Whether to support a load-execute instruction type is a design choice made by processor architects. From work on x86 processors I know that load-execute instructions can improve efficiency via a reduction in dynamic instruction count and in execution latency, at the expense of making the control path more complicated. The alternative approach, typically chosen by “RISC” processors, is to employ a pure load-store architecture.
It is possible that NVIDIA processor architects changed their approach from older GPUs and that load-execute instructions are no longer supported in the latest GPU, presumably to simplify op steering / scheduling. I have not checked into that.
Before we reach such a conclusion, you might want to check that the code idiom you are observing is not simply a consequence of multiple uses of the same constant-memory data. In the case of multiple uses of the same constant-memory data object, moving the data to a register first may have advantages in the compiler’s view. This could be driven by any kind of heuristic considering instruction scheduling, resource contention, energy efficiency, etc.

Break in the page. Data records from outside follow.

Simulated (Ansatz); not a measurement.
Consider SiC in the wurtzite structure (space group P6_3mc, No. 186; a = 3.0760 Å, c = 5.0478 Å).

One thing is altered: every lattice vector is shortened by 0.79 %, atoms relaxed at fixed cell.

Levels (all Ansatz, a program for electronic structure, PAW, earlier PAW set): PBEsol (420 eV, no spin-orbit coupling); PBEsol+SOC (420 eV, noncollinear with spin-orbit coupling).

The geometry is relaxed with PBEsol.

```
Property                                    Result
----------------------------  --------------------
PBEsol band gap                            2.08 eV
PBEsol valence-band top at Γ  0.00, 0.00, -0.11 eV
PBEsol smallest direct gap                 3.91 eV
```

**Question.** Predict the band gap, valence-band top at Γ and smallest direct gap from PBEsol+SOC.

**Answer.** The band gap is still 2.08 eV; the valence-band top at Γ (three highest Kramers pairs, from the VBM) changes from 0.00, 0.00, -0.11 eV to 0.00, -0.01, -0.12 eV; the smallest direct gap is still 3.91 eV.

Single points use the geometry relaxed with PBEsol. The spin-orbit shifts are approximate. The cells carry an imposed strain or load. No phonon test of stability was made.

While that is true, an access to constant memory may still be more expensive than an access to the register file. In older GPUs, the assumption was that the costs are “close enough” and that a constant-memory access occurs with “near-register speed”, making constant memory access an attractive alternative especially on register-starved early GPU architectures. The balance may have shifted more strongly in favor of register access for best performance in the recent past, but that is just (reasoned) speculation. I don’t think NVIDIA has published a detailed discussion of these tradeoffs for their recent GPU architectures.
[Later:]
After poking around a bit, I see load-execute instructions with constant-bank references being generated up to and including sm_89, but not for sm_90 and later architectures. So it does seem like load-execute instructions no longer exist in the latest GPU architectures.